Rubric focus for this step: Reproducibility.


Project Structure

Organize your Jupyter notebook with the following section headers:

1. Business Question and Context
2. Data Description and Dictionary
3. Data Cleaning and Preparation
4. Exploratory Data Analysis
5. Statistical Analysis
   5a. Group Comparison / A/B Test
   5b. Regression Analysis
   5c. Segmentation Analysis
   5d. Trend / Forecast Analysis
6. Business Recommendations
7. Limitations and Caveats
8. Ethical Considerations
9. References

Submit the following files: - capstone_business_analytics.ipynb — your complete Jupyter notebook - executive_report.pdf — your 3-page executive report - presentation.pdf (or .pptx) — your 5-7 slide deck - Any data files needed to run the notebook


Tips for Success

  • Think like a business person, not a student. Your audience doesn't care that you ran an ANOVA — they care whether the East region is underperforming and what to do about it. Lead with the business insight, then back it up with the statistics.

  • Quantify the impact. "Statistically significant" isn't enough. "Significant, with an estimated annual impact of $340,000" is what gets action. Translate your findings into dollars, customers, time, or whatever metric the business cares about.
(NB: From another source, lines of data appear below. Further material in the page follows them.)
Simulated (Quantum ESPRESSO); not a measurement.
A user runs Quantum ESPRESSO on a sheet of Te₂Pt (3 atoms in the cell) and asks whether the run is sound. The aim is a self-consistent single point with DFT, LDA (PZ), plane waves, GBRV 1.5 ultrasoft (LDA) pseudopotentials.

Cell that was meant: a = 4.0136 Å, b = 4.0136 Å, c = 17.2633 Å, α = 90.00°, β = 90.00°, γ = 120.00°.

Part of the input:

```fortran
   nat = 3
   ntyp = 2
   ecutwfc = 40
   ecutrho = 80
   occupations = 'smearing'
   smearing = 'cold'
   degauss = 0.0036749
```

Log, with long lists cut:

  • One chart, one message. Every visualization should make exactly one point, and that point should be obvious within 5 seconds. If it takes longer, simplify the chart.

  • Acknowledge what you don't know. The strongest business reports are honest about limitations. "This analysis cannot determine whether the new layout caused higher sales because it was not a randomized experiment" is a sign of sophistication, not weakness.

  • Use the rubric. It's included in this section. Read it before you start.

  • Proofread the executive report. Typos and sloppy formatting undermine credibility. If you're presenting to a VP, present like a professional.


Assessment

This project is assessed using the Capstone Rubric provided in this section. The rubric evaluates eight criteria:

Criterion Weight
Question Formulation 10%
Data Handling 10%
Statistical Analysis 25%
Visualization 15%
Interpretation 15%
Ethics 5%
Communication 15%
Reproducibility 5%

Total: 100%

Note: The weighting for this project gives extra weight to Communication and Visualization (compared to the Public Health project) because the business context demands clear, audience-aware presentation.

See the detailed rubric for performance level descriptions (Excellent / Good / Developing / Needs Improvement) for each criterion.